Multiaxial fatigue models for short glass fibre reinforced polyamide. Part II: Fatigue life estimation

Components made of short fibre reinforced thermoplastics are increasingly used in the automotive industry, and more frequently subjected to fatigue loadings during their service life. The determination of a predictive fatigue criterion is therefore a serious issue for the designers, and requires the knowledge of the local mechanical response. As the cyclic behaviour of polymeric material is reckoned to be highly nonlinear, even at room temperature, an accurate constitutive model is a preliminary step for confident fatigue design.Constitutive equations for the cyclic behaviour, developed and validated by the authors in Part I of this paper [Launay et al., Int J Fatigue, in press], are applied to the mechanical analysis of fatigue campaigns carried out by Klimkeit et al. and De Monte et al. on specimens made out of polyamide 66 reinforced with 35 wt.% of short glass fibres. Both studies are performed at room temperature, with material conditioned at the equilibrium with air containing 50% of relative humidity (RH50) or dry-as-moulded (DAM).Post-processing the cyclic response in steady-state allows the comparison of several fatigue criteria. The fatigue databases involve various loadings, including the study of multiaxiality and mean–stress effects on different microstructures. Among all physical quantities, the dissipated energy density per cycle ΔWdiss displays the best correlation with the fatigue life.

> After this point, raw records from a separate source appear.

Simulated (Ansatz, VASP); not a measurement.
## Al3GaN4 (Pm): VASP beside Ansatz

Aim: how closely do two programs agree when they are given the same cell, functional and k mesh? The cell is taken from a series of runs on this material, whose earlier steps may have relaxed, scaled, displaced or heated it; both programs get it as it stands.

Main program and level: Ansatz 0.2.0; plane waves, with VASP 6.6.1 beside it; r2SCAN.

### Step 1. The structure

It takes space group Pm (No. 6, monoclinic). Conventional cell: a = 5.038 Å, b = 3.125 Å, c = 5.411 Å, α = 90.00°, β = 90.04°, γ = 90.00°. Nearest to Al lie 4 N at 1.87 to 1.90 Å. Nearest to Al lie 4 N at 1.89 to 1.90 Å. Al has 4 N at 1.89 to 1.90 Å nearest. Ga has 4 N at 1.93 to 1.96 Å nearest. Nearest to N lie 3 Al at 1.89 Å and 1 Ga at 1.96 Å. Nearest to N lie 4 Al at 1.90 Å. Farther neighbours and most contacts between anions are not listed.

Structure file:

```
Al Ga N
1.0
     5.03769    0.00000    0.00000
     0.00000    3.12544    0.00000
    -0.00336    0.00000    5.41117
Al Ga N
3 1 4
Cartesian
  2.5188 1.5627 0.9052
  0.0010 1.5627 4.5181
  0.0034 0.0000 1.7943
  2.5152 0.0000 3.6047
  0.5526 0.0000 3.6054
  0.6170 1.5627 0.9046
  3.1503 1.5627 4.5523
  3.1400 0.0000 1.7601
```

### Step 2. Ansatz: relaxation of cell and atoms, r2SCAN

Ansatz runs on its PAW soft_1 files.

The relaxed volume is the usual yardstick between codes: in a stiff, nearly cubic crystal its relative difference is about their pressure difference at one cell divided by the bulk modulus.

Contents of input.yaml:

► An anisotropic and nonlinear constitutive behaviour is used for the computation of the cyclic response. ► This constitutive model is applied to multiaxial fatigue tests presented in the literature by others. ► Mechanical values are computed in the steady-state regime of stress-controlled fatigue tests. ► The dissipative energy density per cycle is well correlated to the fatigue life. ► The proposed energy criterion is more predictive than other published criteria.